Unlimited Perfectibility

Interiors                 -                     Exteriors
Conservative         -                     Liberal
Individual              -                     Environment

The typical liberal, recall, does not believe in interior causation, or even in interiors, for that matter.

The typical liberal epistemology (e.g., John Locke) imagines that the mind is a tabula rasa, a blank slate, that is filled with pictures of the external world.

If something is wrong with the interior (if you are suffering), it is because something is first wrong with the exterior (the social institutions)—because your interior comes from the exterior.

This "blank slate" view of the human mind—with its correlates in a psychology of behaviorism and associationism, and an epistemology of empiricism—was adopted by liberalism for many reasons, not least of which that promised the "unlimited perfectibility" of human beings through various types of objective social engineering.

All innate differences, capacities, and structures were summarily rejected, and human beings, born in a state rather akin to a blob of silly putty, could thus be molded by exterior institutions and forces (behaviorism, associationism) into any desired state.

James Mill and his son John Stuart Mill embraced these ideas for a simple reason: "In psychology," John wrote of his father, "his fundamental doctrine was the formation of all human character by circumstances [objective causation], through the universal principle of association, and the consequent unlimited possibility of improving the moral and intellectual condition of mankind…."

This improvement could occur by behavioristic education, where the proper exteriors are imprinted on the interiors; or, especially in later versions, by more aggressive social engineering (which is why behaviorism—no matter how crude and incorrect in most respects—remained the state psychology of the Soviet Union, and it remains the implicit psychology of many forms of traditional liberalism).

"In one of his earliest speeches, [John Stuart] Mill announced that he shared his father's belief in perfectibility; that same faith is no less strongly expressed in the last of Mill's writings.

Innate differences he always rejected out of hand, never more passionately than in his The Subjection of Women (1869), in which he argued that even 'the least contestable differences' between the sexes are such that they may 'very well have been produced by circumstances [objective causation] without any differences of natural capacity [subjective causation]."

Always there is the blank slate, into which a more perfect world will be poured from the outside, with no thought that there might be realities on the interior that need to be addressed as well.

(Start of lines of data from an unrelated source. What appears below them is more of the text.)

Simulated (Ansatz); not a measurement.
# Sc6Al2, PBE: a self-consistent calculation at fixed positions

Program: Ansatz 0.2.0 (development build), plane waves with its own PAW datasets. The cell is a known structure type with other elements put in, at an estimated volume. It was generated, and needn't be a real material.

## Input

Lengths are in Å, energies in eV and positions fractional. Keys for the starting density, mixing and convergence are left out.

The "blank slate" meant radical social policy. "Associationism, in Mill's eyes, is not merely a psychological hypothesis, to be candidly examined as such: it is the essential presumption of a radical social policy."

[Ken Wilber]
'Some Thoughts on Integral Politics'

We [...] need to abandon the Marxist critique of race, and accept that human beings are fallible creatures who discriminate and pre-judge and sometimes fall below the standards required of the anti-racist lobby;

and that it is impossible to create a society based on the assumption that people are perfectible.

[Ed West]
The Diversity Illusion, p. 239

If we can make men happier, it does not matter if we make them poorer, it does not matter if we make them less productive, it does not matter if we make them less progressive, in the sense of merely changing their life without increasing their liking for it.